⛔ [DEPRECATED] Active at https://github.com/UTMediaCAT/mediacat-domain-crawler

MediaCAT is open-source web-based application, with a curated search engine. It crawls designated news websites and twitter accounts for citations of or hyperlinks to a list of source sites. MediaCAT then archives all referring stories and source stories, in preparation for an advanced analysis of the relations across the digital news-scape.

Home page

Voyage currently has 2 components:

Web Server is capable of editing and displaying all the stored data as well as scopes you will provide to Explorer, through your favorite browser.
Explorer searches the web using scopes given through to the Web Server and goes for exploring for you. It will automatically store all relevant informations found on the way, so that you can show all the loot through Web Server.

Requirements

Before installation, verify you meet the following requirements

Python 2.7.9+

The required version should be installed on Debian Jessie (and up), as well as Ubuntu 14.04 LTS (and up). You can check your current version by python --version

Note: The project as of right now is supported up to Python 3.5.2. on Ubuntu 16.0.4. It is currently in the works to make the project compatible with Python 3.6.9. on Ubuntu 18.0.4.

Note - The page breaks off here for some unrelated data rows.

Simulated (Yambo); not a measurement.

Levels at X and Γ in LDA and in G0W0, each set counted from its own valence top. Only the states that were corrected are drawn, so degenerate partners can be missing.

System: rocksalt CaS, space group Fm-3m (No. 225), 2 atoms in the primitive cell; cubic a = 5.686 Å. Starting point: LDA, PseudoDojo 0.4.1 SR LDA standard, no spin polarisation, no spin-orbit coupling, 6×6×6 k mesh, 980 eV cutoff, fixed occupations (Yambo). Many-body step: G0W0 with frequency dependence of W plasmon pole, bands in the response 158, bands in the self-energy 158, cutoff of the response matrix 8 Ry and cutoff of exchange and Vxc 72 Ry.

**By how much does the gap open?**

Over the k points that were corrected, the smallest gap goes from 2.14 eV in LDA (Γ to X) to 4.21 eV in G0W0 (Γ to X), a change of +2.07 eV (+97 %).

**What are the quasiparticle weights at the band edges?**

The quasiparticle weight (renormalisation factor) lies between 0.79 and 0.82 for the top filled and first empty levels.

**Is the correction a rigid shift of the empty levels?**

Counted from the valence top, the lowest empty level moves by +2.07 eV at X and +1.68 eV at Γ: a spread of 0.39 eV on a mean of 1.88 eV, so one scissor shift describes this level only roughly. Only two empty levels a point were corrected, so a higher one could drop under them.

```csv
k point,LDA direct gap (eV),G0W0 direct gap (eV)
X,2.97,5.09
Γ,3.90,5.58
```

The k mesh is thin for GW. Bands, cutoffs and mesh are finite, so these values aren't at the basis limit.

If your Python version differs from Python 3.5, we highly recommend using virtual environment tools (such as pyenv) to help manage multiple Python versions.

Typically, to use Python 2 use python. To use Python 3 use python3. To use whatever python version is set in your python virtual environment, use python.

Wget 1.14+

You can check your current version by wget --version

Installation

Clone the repo
Go to the main folder
Run the install script:

sudo -i
sudo ./InstallScript.sh

Set Up Database

Log into admin account

In order to use Postgres, we'll need to log into that account. You can do that by typing:

sudo -i -u postgres

You will be asked for your normal user password and then will be given a shell prompt for the postgres user.

Get a Postgres Prompt

You can get a Postgres prompt immediately by typing:

psql

Add a password for the user:

By default, when you create a PostgreSQL cluster, password authentication for the database superuser (“postgres”) is disabled. In order to make Django have access to this user, you will need to add password savely for this user.

In the Postgres prompt:

postgres=# \password
Enter new password: password
Enter it again:password

Create Database

In the Postgres prompt:

postgres=# create database mediacat;
postgres=# create database crawler;

You may exit out of postgres now

To integrate this database with Django:

Plase configure the databse setting in Frontend/Frontend/settings.py. For example:

DATABASES = {
    'default': {
        'ENGINE': 'django.db.backends.postgresql_psycopg2',
        'NAME': 'mediacat',
        'USER': 'postgres',
        'PASSWORD': 'password',
        'HOST': 'localhost',
        'PORT': '5432',
    }
}

Configuration

You can edit the config.yaml file for personal settings

‼️ IMPORTANT ‼️

For production instances, be sure to use a new randomized SECRET_KEY in Frontend/Frontend/settings.py. A new SECRET key can be generate with the following python script:

import random
''.join(random.SystemRandom().choice('abcdefghijklmnopqrstuvwxyz0123456789!@#$%^&*(-_=+)') for _ in range(50))

Twitter Crawler

Please configure twitter credentials in config.yaml before using twitter crawler. You can get twitter credentials from https://apps.twitter.com/.

Usage: Web Server

If it is your FIRST time to run the server:

please make sure to apply migrations under Frontend folder:

python manage.py makemigrations
python manage.py migrate

And create admin users

python manage.py createsuperuser

Otherwise start/stop the server:

To start python server.py run

(note: if using port 80, thensudo is needed to run/stop the server)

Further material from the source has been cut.